Spindrift

Once again under the guidance of the Beachbum (from Remixed), I whipped up a batch of Spindrift Jr.’s for my wife and I, preferring the smaller scale to the larger original version.  However, even though the recipe sounded clearly better, not simply for its complexity, but for the abundance of flavor, my biggest challenge came when failing to find a favorable shaped glass for the Spindrift’s much larger amount.  Although I do not yet have a large snifter, a tall beer glass will have to do – either that or the huge pickle jar I use for infusing, which would of course be silly (but not absolutely out of the question).

I saw some passion fruit at the grocery store, and decided to make some fresh syrup.  Upon extracting the juice from around the seeds, very similar to pomegranate, for some reason I was surprised how tart it tasted.  Up until that point, passion fruit juice had always tasted sweet, meaning I was ignorantly surprised how much better and pure the juice tasted.  Why would this surprise me after all the harping I practice in pronouncing how much better fresh juice is to concentrate/frozen/manufactured products?  The robust passion fruit declared itself incomparable, and bolder than any attempt otherwise, from now on dragging me from Plato’s pitch-black cave into the light.

Normally I use containerized juice, prefer paying for shipping to get the Ceres brand, but am not above using Welch’s nowhere-near attempt – when the supermarket has it on its shelves.  It is simply a fact of life:  Sometimes it is difficult finding passion fruit juice.  Making your own juice takes a bit of time to prepare, yet far less time if you’re unable to find any purchasable juice, and above all worth tasting at least once.  Seriously, even if you buy one passion fruit, just one, and are able to get less than a half an ounce of juice – it is worth it.

To make passion fruit syrup:  Cut the passion fruit in half with a sharp knife (worse than a tomato – the skin defends against slicing), then scoop out the fruit into a wire mesh strainer.  Mash the fruit to break the membrane surrounding the seeds, or the use of a blender on slow speed, careful not to harm the seeds themselves.  The membrane is pretty resilient, and will require a good share of elbow grease if mashing with a spoon.  Please remember to scrape off the bottom of the strainer.  Doesn’t passion fruit smell great?  Next, stir some fresh simple syrup with the juice in a sauce pan on medium heat, warming the mixture together without boiling for a couple minutes, seeing steam rise.  Or make the simple syrup in the pan with the juice, which is a 1:1 ratio of sugar to water – or 2:1 if wishing to make “rich simple syrup.”  Please remember – “rich” means very sweet.  Turn off the heat and cool to room temperature, approximately twenty minutes.

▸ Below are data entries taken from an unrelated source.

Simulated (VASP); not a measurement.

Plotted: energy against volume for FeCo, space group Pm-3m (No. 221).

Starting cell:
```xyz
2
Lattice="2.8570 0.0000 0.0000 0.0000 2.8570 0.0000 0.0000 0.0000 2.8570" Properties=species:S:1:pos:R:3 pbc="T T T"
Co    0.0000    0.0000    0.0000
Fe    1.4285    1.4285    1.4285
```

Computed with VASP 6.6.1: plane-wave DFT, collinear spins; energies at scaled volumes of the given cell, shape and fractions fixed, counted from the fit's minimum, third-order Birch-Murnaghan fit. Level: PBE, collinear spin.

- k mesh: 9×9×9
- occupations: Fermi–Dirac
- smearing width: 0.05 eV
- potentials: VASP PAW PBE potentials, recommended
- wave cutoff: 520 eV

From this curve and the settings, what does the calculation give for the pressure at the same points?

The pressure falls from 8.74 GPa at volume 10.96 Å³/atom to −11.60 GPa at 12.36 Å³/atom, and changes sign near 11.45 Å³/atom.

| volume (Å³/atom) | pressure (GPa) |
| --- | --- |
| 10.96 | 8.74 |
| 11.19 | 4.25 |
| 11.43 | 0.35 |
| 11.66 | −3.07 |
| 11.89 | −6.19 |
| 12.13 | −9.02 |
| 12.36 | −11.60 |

This post is about a drink, not a fruit; yet the fruit can clearly make the drink, if not make it better.  Fresh lemon juice is a must, there is no substitute.  I would say the same about orange juice.  Some oranges simply do not taste as good if they are not in season.  That does not mean I will ever choose concentrate over freshly squeezed.  I squeezed a couple oranges, and used the peel (along with the lemon) for a pleasant bouquet.  Jamaican and demerara rums go very well together with their independently rich flavors and complexities.  I think the vanilla and passion fruit stand as the true character of this drink.  I was tempted to make a strong syrup from a vanilla bean, but did not want to tamper with the undeniable strength and straight-forward essence of the extract, or over-reach with sweetness.  As it is, the Spindrift is very well-balanced between tartness and sweetness.

If this drink sounds too big, or the combined ounces of rum sound too much for a work night, split it with a loved-one, or make a friend.  There’s nothing in the rule book about straining a Spindrift into a pitcher for two.

Spindrift

Spindrift
3 oz fresh orange juice
2 oz fresh lemon juice
1 oz passion fruit syrup
3/4 oz simple syrup
1/2 tsp vanilla extract
2 oz dark Jamaican rum (Coruba)
1 1/2 oz demerara rum (El Dorado)
1 oz light Puerto Rican rum (Bacardi)
20 oz crushed ice (2 1/2 cups)

Blend for 10 seconds, pour unstrained into a large, chilled snifter.  Garnish with orange and lemon wheel, and if you freshly made the syrup – a spent half shell of passion fruit.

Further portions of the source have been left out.